While achievements in the field of computer vision are often so industry specific that progress is hard to see, the developments in the last few weeks have been unequivocally significant: Facebook launched “Moments,” which recognizes which of your friends are in the photos you take; Google released a new photo app with automatic tagging abilities that allow a user to search for words like “sunset,” “dog,” or the color “blue,” without ever manually tagging a picture; GumGum, a company that uses computer vision to identify the content of an image and then places ads to match that image, raised $26 million in venture capital; and the Merlin Bird Photo ID tool, which allows users to identify hundreds of species of birds by uploading an image, finally launched, triggering the excited tweets of ornithologists nationwide.

But what exactly is computer vision? Simply stated, computer vision is a type of artificial intelligence (AI) in which researchers are teaching computers to see like humans do, with context and analysis, and with the ability to understand 3-D geometry, relations, emotions, and actions, capabilities that they have never had in the past.

portraits-frame (1)While a 3-year old can describe, with great accuracy, what’s going on in a picture, our most powerful computers often fall short.  For instance, computers have a hard time identifying these distorted faces, and self-driving cars are hampered by the inability to distinguish a crumpled paper bag on the road from a rock, or at least they have been until recently, as Stanford’s Fei-fei Li, explained in a Ted talk.

Although computers tend to fall short (for now!), visual processing largely determines how we, as human beings, experience the world.

Visual processing demands the use of a full 20 percent of our brains, and it has been scientifically proven that we react to and recall visual information best–simply hearing something leads to 10 percent recall, but adding an image to that information increases recall by 55 percent.

So it shouldn’t be surprising that a tweet with an image gets an 18 percent higher click-through-rate than an imageless post on social media, or that Facebook announced in 2013 that images account for over half the content in an average newsfeed. Or that, globally, video posts have increased by 75 percent since last year.


The rise of visual data on a web where brands are crying for attention comes as no surprise, but there’s a problem:

There’s this treasure trove of data these companies are sitting on in the form of the visual web. That data for the most part is uncategorized. It’s a black box.

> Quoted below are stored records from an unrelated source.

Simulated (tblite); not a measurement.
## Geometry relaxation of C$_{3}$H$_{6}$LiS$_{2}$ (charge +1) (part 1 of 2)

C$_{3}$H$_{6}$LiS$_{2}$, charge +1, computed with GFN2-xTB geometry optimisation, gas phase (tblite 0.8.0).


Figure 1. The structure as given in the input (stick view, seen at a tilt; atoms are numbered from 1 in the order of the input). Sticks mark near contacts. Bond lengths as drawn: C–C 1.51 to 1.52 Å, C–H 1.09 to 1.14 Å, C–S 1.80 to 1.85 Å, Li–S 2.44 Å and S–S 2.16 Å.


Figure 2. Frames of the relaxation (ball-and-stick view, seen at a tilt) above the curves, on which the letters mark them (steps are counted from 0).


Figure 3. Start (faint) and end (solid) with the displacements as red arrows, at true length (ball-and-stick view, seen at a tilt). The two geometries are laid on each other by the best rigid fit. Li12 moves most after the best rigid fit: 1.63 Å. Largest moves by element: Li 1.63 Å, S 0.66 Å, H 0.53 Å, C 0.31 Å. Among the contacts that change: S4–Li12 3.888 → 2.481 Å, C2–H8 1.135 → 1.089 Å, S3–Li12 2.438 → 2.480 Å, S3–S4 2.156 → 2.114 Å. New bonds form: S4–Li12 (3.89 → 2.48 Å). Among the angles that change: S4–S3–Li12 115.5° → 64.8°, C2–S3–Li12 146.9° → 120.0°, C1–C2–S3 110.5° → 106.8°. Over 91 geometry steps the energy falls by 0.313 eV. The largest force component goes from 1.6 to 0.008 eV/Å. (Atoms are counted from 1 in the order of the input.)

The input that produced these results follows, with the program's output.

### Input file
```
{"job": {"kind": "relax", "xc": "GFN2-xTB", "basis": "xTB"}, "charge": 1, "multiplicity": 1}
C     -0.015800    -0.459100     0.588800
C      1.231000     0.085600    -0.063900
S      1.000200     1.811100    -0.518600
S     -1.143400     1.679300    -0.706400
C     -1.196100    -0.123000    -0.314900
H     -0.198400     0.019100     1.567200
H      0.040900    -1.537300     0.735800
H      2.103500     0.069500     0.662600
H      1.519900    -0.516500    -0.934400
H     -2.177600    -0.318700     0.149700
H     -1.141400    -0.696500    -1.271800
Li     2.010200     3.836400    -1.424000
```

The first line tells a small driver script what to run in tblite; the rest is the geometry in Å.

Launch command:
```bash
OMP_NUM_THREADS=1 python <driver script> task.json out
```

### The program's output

Explained Justin Fuisz, CEO of Fuisz Media, a company that uses image recognition to attach branded calls to action to objects in videos, in an interview to with AdAge in 2014.

Traditionally, companies have derived information about images by tapping metadata, captions and associated article text, but the lion share of photo and video content are not properly captioned and even if they were, the information might still not be so helpful, according to GumGum CEO Ophir Tanz:

“85% of the time textual data does not support the actual brands that are showing up in an image”

14995977792_bd6746ee4d_zAccordingly, the mandate for computers is to get into the object, the image, the video, in order to understand it and communicate about it as well, or even better, than a person would.


Expect the next 24 months to bring massive developments in the computer vision field, many of which may directly or indirectly affect you.


Computer vision gives us access to a data gold mine that will change marketing forever by…

1. Widening  the pool of measurable resources

People stream videos in many languages and thus text searches for captions are of extremely limited value. Dextro analyzes every public video on Periscope and MeerKat and categorizes content into trending themes.  The app lets users query images and video and delivers data results that can be analyzed, visualized and used just like any other kind of data metrics for websites or mobile apps.

2. Alerting business owners to how often and in what context their brands show up

1.8 billion photos are shared on social media every day, and the number is just growing. But because of the “black box” effect, much of that data is inaccessible to marketers. Ditto Labs is trying to change that using its proprietary software to look inside photos and identify a brand’s logo.

Marketers can follow users who are posting images of their product or they can serve ads to those same customers.  An entirely new level of customer insight may be possible by looking at customers who post photos of a brand, but do not mention it by name.

3. Facilitating the development of real-time focus groups

If you’re thinking that advances in computer vision are limited to the screen, think again. The most radical changes will happen IRL. Affectiva is just one of several new pieces of software that will be able to read your emotions in real-time by tracking your facial expressions.  Having already secured $20 Million in funding, Chief Science Officer, Rana el Kaliouby, isn’t worried that he’ll freak people out. Recalling the “Intel inside” motto, Kaliouby imagines “Affectiva-embedded” inscribed on all our belongings. “It’ll sit on your phone, in your car, in your fridge. It will sense your emotions and adapt seamlessly without being in your face,” he told Wired in an interview last month.

Although that might seem outlandish, it might not stop there: emotionally intelligent software coupled with spreading surveillance technology could lead to a  variety of Big Brotheresque scenarios. For instance, a video billboard that records a viewer’s reaction in real-time can push emotional analytics to the content creator, who can tweak the video to incrementally evoke the desired reaction.

While the lack of an opt-in option makes that an extreme scenario, it may not be too far off. According to a promotional Affectiva video,

In the TV and digital advertising world, our emotion data has [already] been used to identify flops and predict at what point viewers will skim. In the movie world, our emotion data has [already]  been used to identify the most engaging beats to optimize movie trailers and predict box office earnings.

Like all advances in technology,  breakthroughs in computer vision will expand our capabilities beyond what we believed was possible, and like all potential developments, especially the ones that frighten us, it’s going to be thoroughly scrutinized.  That’s good news, because, as the inimitable psychologist and  behaviorist, B.F. Skinner told us, “the real problem is not whether machines think, but whether men do.”